Conversation in your classroom is as important as conversation in real life. Which is to say the least very important. Without conversation skills one cannot communicate ones needs, nor can one answer questions and debate possibilities or outcomes. Details and knowledge without the ability to communicate them are largely useless. How big a classroom is will vary, but not the way a student learns… As all teachers know, a quiet student concentrating is a victory sometimes but not if the student doesn’t pop their head up and show off what they learnt. Also, a quiet classroom is bliss, but if a classroom full of eager students is quiet all the time, then a teacher should be worried. Below we answer four important questions in regards to classroom conversation.

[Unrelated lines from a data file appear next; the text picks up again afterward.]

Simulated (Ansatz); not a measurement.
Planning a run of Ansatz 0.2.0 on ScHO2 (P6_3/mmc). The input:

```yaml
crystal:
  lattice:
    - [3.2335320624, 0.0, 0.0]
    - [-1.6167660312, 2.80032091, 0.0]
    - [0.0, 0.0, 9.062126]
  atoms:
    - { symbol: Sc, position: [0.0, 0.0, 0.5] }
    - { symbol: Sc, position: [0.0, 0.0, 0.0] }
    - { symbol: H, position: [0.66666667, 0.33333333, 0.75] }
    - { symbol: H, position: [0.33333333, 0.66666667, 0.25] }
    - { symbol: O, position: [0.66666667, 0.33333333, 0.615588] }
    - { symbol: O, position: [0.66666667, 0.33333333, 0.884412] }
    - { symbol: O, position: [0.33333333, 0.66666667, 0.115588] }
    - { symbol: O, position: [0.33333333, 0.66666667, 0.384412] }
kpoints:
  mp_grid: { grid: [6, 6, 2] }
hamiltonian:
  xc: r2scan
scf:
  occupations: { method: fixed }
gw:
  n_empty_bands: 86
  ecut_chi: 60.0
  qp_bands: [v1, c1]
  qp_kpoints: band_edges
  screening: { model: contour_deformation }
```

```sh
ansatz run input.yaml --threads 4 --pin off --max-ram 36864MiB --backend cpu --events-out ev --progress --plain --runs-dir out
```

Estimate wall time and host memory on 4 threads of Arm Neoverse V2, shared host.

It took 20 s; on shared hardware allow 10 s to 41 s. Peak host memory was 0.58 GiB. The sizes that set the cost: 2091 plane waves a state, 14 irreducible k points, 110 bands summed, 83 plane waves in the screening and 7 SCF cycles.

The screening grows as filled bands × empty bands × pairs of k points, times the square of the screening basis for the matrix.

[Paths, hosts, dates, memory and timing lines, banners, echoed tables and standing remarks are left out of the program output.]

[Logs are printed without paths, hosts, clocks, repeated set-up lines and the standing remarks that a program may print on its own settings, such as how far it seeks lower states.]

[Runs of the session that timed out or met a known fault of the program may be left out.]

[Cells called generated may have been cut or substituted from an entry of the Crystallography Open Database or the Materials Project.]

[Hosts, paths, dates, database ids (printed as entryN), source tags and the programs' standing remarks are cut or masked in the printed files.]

What is good classroom conversation?
A teacher has many tools in his arsenal with which to implement good learning. One of these is the classic conversation. Conversation is good because it draws the student out from the desk, the activity and themselves. The student gets to use things learned in real time, form opinions and ask questions. Good conversation is the goal. Good conversation invokes spritely communication in classrooms and above all – is fun. It allows the student to gather their thoughts and reply in kind. Just like they will in real time conversations in their future.
But beware, classroom conversation that goes unchecked can descend into madness, resulting in nobody learning anything except how to outbid another in volume. Also, students can often digress into topics unsuitable for a classroom or just plain wrong for your lesson. It is a teacher’s job to keep classroom conversation in-check, a master of ceremonies if you will. This is a good way to teach the students how to stay on course in conversation. Which in real life will be very handy. However, it is through planning and prompting that this can be achieved.
Important to note is that good learning is FUN. So a good teacher must be sure to inject fun elements into the lesson plan, making sure to keep the conversations about things the students care about. Finding out the latest trends and basing the class conversation around that will keep the student eager to know and to show what they have learnt.
Why does it help improve understanding and grades?
As any human will attest. Conversation improves memory. A student can link it to word play and movement, and react to comments, thus, the language will imprint itself in the students mind. It is the pinnacle of evidence based learning. Design thinking within the learning spectrum is important also. You can lead on from one conversation to another, while keeping both relevant and fun. You can design the lesson so as to call back all the conversations the student had throughout the lesson, culminating in an all knowing ‘ahhhhh ‘moment from the students. It is a tried and tested method. Splitting up the class into small sections enables better learning and allows the student to converse in an easier setting. We don’t want to reinvent the wheel, but we do want to improve its function.
How it helps to develop communication and confidence?
Questions, answers, theories, maybe’s. These are all great ways to develop conversation skills. A teacher can start with a good question. An open question that can take many answers. Then the student can be given time to write down thoughts and ideas. Describing things for example is a good way to get the learning pot bubbling. A student, given the opportunity to write down her ideas on a subject can then lean on the notes during a conversation. Eventually the student won’t need to write or lean, she can just get stuck into the conversation fully equipped to ask, answer and theorise.
With modern technologies such as Kapture8 you are able to ‘Kapture’ the evidence to help improve and monitor progress during your lessons. Learning is fun and assessment should not hinder learning but help to extend and enhance! Find out more about Kapture8 by contacting us on [email protected]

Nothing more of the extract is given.